It doesn’t need to be like that. We have the amount of space that the builder and the bank manager (or landlord) saw fit to give us, and we need to make this relationship work. Yes, there has to be some compromise, but there should also be a whole lot of love, a few laughs and plenty of moments that make your heart sing. Like the one when you realise that, for all the crumpled shirts in the overstuffed wardrobe and the mug stains on the coffee table, there is really, truly, nowhere else you would rather be. That you are home. That you are, despite its idiosyncrasies and multiple annoying habits, mad about your house.

This book will help you define your personal style, teach you about the perils of Pinterest and help you work out what colours you like. It will lead you around your home room by room, looking at all the elements you need to consider in order to make the best of what you’ve got. The answer isn’t always ripping down the walls; instead, it’s often about using the space to its best advantage.

We’ll look at the lighting, the flooring, the storage and the layout. We’ll discuss the key pieces of furniture, from how to buy a sofa to choosing a mattress; the pros and cons of different kitchen worktops; and how to give your room that key element that makes it uniquely yours.
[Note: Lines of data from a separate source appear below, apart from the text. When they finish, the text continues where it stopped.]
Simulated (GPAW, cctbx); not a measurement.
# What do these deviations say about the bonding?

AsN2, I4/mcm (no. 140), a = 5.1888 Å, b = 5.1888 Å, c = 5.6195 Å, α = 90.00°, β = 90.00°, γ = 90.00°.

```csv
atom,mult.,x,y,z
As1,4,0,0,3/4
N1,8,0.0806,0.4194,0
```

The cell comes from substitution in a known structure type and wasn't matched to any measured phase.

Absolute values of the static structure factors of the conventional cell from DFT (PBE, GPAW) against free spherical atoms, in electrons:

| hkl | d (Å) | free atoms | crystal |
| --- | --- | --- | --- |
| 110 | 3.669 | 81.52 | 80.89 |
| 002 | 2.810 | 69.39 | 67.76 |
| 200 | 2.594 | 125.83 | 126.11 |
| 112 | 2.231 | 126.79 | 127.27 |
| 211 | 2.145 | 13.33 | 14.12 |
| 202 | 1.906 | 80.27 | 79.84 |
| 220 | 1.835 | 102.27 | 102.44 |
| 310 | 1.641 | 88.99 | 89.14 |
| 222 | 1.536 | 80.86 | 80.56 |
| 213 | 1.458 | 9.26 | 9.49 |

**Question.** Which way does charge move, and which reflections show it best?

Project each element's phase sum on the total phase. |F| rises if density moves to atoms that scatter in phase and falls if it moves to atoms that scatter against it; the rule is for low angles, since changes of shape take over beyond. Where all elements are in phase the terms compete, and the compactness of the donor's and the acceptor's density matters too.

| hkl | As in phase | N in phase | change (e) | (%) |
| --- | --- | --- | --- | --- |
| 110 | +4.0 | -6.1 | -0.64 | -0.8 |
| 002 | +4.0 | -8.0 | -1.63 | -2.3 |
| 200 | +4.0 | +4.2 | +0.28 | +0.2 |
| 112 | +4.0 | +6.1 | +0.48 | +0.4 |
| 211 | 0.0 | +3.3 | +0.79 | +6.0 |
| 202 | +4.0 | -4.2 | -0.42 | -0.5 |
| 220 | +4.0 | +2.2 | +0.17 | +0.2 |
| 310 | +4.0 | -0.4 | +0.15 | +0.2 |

Every room should have something that draws you in. An amazing piece of furniture, a funky light, a family heirloom. So come with me around your own home, whether it’s a one-bedroom flat or a ten-bedroom villa – they all have elements in common – and let’s see how we can make it tell your story.

What finally matters is that your house works the way you want it to. And that it is a pleasant place to be in.

Ray Eames, 1959

I’m going to make a radical assumption here: that you’ve been making your own sartorial choices for some time, and that it’s been a while since your mum stopped choosing your clothes. If you haven’t, you should probably pass this book along to the person who is making those decisions for you.

If you’re still reading, we can assume that you have a pretty good idea of what you like to wear. But many of you will be paralysed with indecision when it comes to dressing your house – and you do need to think of it in those terms. In many ways it’s easier to find clothes for your house because your house doesn’t have fat days, or hangover days, or days when it can’t quite be bothered and just wants to wear tracksuit bottoms and lie on the sofa with a packet of biscuits. Your house, flat, penthouse, apartment or cottage is the same size all year round and probably the only thing that changes is the light, which depends on the weather outside and the time of day (we’ll come to that later on).

In the meantime, the first thing you need to bear in mind when you’re planning your décor, whether it’s a full refurb or a gentle tweak, is that you do know what you like, it’s just that you haven’t quite worked out how to relate your favourite shoes to the wardrobe you want to put them in.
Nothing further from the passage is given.